The Story Behind Archegos Capital & The Massive Sell-off

This sell-off has many worried as the reason looks similar to the Lehman moment, which caused the global financial crisis in 2008.

What Happened?

Last Friday, Viacom CBS slumped 27% on Friday while Disovery also fell 27%. Shares of China-based Baidu and Tencent Music slumped during the week, falling as much as 33.5% and 48.5%, respectively, from Tuesday’s closing levels. According to Bloomberg, this *sell-off erased $35 billion from the values of major stocks ranging from Chinese technology giants to U.S. media companies.
(*Sell-off is the sale of shares, bonds, or commodities, especially one that causes a plunge in price)

The Backstory

All this happened because Archegos Capital Management, a New York-based private investment firm resorted to a massive fire sale of stocks worth $20 billion on Friday. A trader told CNBC that Goldman Sachs, Morgan Stanley, Credit Suisse and Deutsche Bank all forced Archegos to liquidate many of the China internet names via unregistered trades.

Why did the investment banks push Archegos to sell the stocks?

Archegos Capital was using tons of borrowed money from investment banks/brokers to make outsized bets and pledged as collateral with them. So, when the value of the pledged shares declines, the investment banks will ask for additional shares as collateral. This is called margin call.

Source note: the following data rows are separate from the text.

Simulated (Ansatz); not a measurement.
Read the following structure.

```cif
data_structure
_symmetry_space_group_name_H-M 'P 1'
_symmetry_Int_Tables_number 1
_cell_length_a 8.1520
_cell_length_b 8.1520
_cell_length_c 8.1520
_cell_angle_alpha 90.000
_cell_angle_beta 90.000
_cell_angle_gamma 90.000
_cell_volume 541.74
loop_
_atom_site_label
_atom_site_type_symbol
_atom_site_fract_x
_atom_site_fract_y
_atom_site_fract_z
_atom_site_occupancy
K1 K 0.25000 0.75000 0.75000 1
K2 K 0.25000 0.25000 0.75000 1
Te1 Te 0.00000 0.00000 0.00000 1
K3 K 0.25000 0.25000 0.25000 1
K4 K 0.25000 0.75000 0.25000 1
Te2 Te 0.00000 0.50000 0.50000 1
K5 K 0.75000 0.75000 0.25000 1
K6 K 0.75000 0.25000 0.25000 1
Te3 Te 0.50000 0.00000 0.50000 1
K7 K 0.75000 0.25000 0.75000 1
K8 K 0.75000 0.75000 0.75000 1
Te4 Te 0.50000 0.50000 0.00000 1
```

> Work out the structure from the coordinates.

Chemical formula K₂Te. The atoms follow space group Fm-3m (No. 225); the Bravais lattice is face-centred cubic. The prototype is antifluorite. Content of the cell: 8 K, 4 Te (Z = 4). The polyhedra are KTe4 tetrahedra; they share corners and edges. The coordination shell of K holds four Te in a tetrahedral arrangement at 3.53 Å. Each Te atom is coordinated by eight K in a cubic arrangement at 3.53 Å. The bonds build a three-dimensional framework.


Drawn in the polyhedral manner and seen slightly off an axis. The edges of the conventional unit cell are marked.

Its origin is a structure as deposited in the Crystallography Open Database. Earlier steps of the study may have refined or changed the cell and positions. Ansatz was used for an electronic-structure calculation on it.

Now let’s say that the company is unable to provide additional shares, then what happens? Depending on how much the value of the pledged shares that has declined, the broker will sell a part or all of it to recover its money. This is what happened with Archegos. When the investment firm was unable to put up the money, the brokers sold the shares Archegos had pledged with them to make up for the lost amount.

Impact On Investment Banks

Apart from the sell-off that happened on Friday, investment companies such as Nomura and Credit Suisse have also warned of huge losses. Nomura stated that it was evaluating the extent of the potential losses, noting that its estimated claim against the unnamed client was around $2 billion. Sources told FT that the expected loss of Credit Suisse is estimated to be between $3 billion and $4 billion.

Zooming Out

The important thing to notice here is Archegos’ founder and CEO, Bill Hwang’s past. He built Tiger Asia Management in New York partly with money from his former boss. In 2012, he pleaded guilty to insider trading on some Chinese bank stocks and agreed to criminal and civil settlements of more than $60 million. He later closed down that fund. Now, many are questioning why so many big banks lent so much money to a family office whose founder has a problematic past.

The other problem is that there are many other hedge funds that have exposure to the same basket of stocks as Hwang’s family office. So, this is raising questions about whether more problems are waiting for those hedge funds. At present, traders around the world are on high alert and are waiting to see whether more block trades will take place. The traders are also keeping a watch if the fire sale by Hwang’s family office will have fallout on the wider financial system.